Pick 5 numbers - calculate probability that respective 4-number combinations appear for $n-th$ time (given probability for their $n-th$ time)?

253 Views Asked by At

We pick 5 unique (distinct) numbers out of [1..36] numbers (like playing a lottery). Each time we pick 5 unique numbers ("play one ticket") thus we select 5 distinct combinations of 4 numbers out of these 5 (let call such a combination - "tuple4").

We repeat picking 5 unique (distinct) numbers ("play one ticket") many times. After that we average how often certain tuple4 appeared.
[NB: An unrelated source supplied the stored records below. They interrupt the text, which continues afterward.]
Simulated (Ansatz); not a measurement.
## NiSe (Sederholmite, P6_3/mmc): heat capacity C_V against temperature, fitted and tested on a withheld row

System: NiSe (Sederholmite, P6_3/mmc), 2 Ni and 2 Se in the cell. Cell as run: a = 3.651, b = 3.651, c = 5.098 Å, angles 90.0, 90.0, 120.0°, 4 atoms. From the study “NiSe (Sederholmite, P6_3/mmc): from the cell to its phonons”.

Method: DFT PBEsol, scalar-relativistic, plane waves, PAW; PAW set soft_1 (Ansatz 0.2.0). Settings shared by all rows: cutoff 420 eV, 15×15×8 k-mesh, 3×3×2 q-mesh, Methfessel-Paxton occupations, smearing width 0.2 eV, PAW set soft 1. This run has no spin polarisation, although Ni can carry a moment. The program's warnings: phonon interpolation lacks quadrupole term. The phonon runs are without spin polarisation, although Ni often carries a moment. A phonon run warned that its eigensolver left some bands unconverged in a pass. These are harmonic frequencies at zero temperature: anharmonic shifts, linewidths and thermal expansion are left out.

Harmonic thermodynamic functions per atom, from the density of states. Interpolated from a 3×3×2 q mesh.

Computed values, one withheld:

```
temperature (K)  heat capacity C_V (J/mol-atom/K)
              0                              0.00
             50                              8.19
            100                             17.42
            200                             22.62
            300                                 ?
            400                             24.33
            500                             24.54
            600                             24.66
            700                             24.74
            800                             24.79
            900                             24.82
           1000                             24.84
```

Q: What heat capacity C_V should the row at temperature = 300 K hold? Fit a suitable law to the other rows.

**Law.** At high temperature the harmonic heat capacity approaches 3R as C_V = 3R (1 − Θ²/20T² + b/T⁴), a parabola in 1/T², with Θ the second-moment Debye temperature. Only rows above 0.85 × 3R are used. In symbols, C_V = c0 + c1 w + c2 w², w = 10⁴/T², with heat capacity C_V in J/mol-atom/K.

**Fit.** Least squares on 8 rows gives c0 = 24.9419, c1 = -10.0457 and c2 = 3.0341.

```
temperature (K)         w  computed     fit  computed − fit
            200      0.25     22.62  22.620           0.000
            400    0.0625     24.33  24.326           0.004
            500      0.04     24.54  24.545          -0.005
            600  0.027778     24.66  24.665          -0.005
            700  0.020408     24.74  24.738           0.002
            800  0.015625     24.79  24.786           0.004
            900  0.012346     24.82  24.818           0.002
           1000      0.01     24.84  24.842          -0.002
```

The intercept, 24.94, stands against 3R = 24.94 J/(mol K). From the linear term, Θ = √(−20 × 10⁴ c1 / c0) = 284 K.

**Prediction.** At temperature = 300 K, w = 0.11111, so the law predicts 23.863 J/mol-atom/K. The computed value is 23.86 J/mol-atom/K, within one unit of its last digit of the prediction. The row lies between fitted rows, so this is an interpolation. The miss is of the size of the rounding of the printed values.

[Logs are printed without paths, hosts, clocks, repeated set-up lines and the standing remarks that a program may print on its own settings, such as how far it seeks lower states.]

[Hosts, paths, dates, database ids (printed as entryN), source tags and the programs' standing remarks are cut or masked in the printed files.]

It turns out that in N plays there were

  1. 21322 (66%) distinct tuple4 that appeared exactly once (1 time)
  2. 8335 (26%) distinct tuple4 that appeared exactly 2 times (none of tuples from item above included here, same applies below)
  3. 2171 (7%) distinct tuple4 that appeared exactly 3 times
  4. 481 (1%) - distinct tuple4 that appeared exactly 4 times

Percentage is taken from total number of tuple4 appearances (that is: $N*5$).

Now we "play" again (pick 5 unique (distinct) numbers) - what is the probability that among 5 distinct tuple4 that sach a play generates:

  1. At least 3 would appear for the first time (thinking of all last N plays), remaining 2 - we don't care (also for the first time or for any $k-th$ time)
  2. Exactly 2 would appear for the first time and any of the remaining 3 would appear for second or third time (but not for first or 4th+ time)

How can I construct such formulas?

P.S. In all 376'992 possible combinations of 5 numbers from [1..36] there are 58'905 possible distinct tuple4. But I think this information and number of plays (N) is not needed. In my case N = 9400.

My thinking was like

At least 3 would appear for the first time (thinking of all last N plays), remaining 2 - we don't care (also for the first time or for any $k-th$ time): $(0.66)*(0.66)*(1-0.66)*((1-0.66)+0.66)*((1-0.66)+0.66) =$ 15%

At least 3 would appear for the first time (thinking of all last N plays), remaining 2 - only for the second time or more (but not for the first time): $(0.66)*(0.66)*(1-0.66)*((1-0.66))*((1-0.66)) = $ 1,7%

But these results don't seem to reflect what happens really (I did a good random-number computer simulation), so I think I made a mistake somewhere.